Question

I have a list of lists, each list has 3 items in it (for the sake of the example): product type, product color, quantity of product.

What I'm trying to do is to create a dictionary in a way that each product type is a key, and the color and quantities are values. That is, what I'm looking for is this structure:

key1:(tuple1),(tuple2),...

or

key1:[(tuple1),(tuple2),...]

The thing is, as you know, you can't really append tuples as values to keys in dicts.

Here's a simple example to play around with:

my_list = [["ball","red",2],["ball","blue",5],["ball","green",7],["shirt","large",5],["shirt","medium",9],["shirt","small",11]]

inventory_dict = {}

for item in my_list:
    if item[0] not in inventory_dict:
        inventory_dict[item[0]] = (item[1],item[2])
    else:
        inventory_dict[item[0]].append((item[1],item[2]))

When I tried to do something like:

my_list = [["ball","red",2],["ball","blue",5],["ball","green",7],["shirt","large",5],["shirt","medium",9],["shirt","small",11]]

inventory_dict = {}

for item in my_list:
    my_tuple = (item[1],) + tuple(item[2])
    if item[0] not in inventory_dict:
        inventory_dict[item[0]] = my_tuple
    else:
        inventory_dict[item[0]].append(my_tuple)

inspired by this answer I got a "TypeError: 'int' object is not iterable" error.

and when I tried to replace my_tuple with:

my_tuple = list((item[1],item[2]))

inspired by this answer I got a result I can't work with, of this form:

{'ball': ['red', 2, ['blue', 5], ['green', 7]],
 'shirt': ['large', 5, ['medium', 9], ['small', 11]]}

the reason I can't work with it is that for example the len of each value is 4 where it should be 3. The first type and its quantities are separate elements of the value list.

I should mention that in the next step of my code I plan on doing some asthmatics with the quantities.

Hope I was able to explain my problem well enough and hope you can help! Thanks :)

Was it helpful?

Solution

Change the line in your first example to:

inventory_dict[item[0]] = [(item[1],item[2])]

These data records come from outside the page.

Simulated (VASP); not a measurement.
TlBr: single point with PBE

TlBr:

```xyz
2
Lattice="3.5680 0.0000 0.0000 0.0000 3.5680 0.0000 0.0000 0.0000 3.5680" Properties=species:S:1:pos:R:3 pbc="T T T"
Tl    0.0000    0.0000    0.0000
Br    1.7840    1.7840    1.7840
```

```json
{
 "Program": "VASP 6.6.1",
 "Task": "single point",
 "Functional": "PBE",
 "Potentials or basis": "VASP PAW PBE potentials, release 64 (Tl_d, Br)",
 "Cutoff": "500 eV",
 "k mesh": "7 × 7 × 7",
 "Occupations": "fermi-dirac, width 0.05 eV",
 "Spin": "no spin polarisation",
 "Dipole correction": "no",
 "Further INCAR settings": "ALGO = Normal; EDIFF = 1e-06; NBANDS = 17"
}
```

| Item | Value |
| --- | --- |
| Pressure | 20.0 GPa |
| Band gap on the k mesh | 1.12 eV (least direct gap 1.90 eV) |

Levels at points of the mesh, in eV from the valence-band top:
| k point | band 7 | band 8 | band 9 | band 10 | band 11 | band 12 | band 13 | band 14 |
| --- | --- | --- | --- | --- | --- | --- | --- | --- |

If you want to be able to append things later, you need to make the value a list the first time you create it.

You could also use collections.defaultdict, which would let you just do:

inventory_dict = collections.defaultdict(list)

and then you can dispense with the if-then and just do the loop like this:

for item in my_list:
    inventory_dict[item[0]].append((item[1], item[2]))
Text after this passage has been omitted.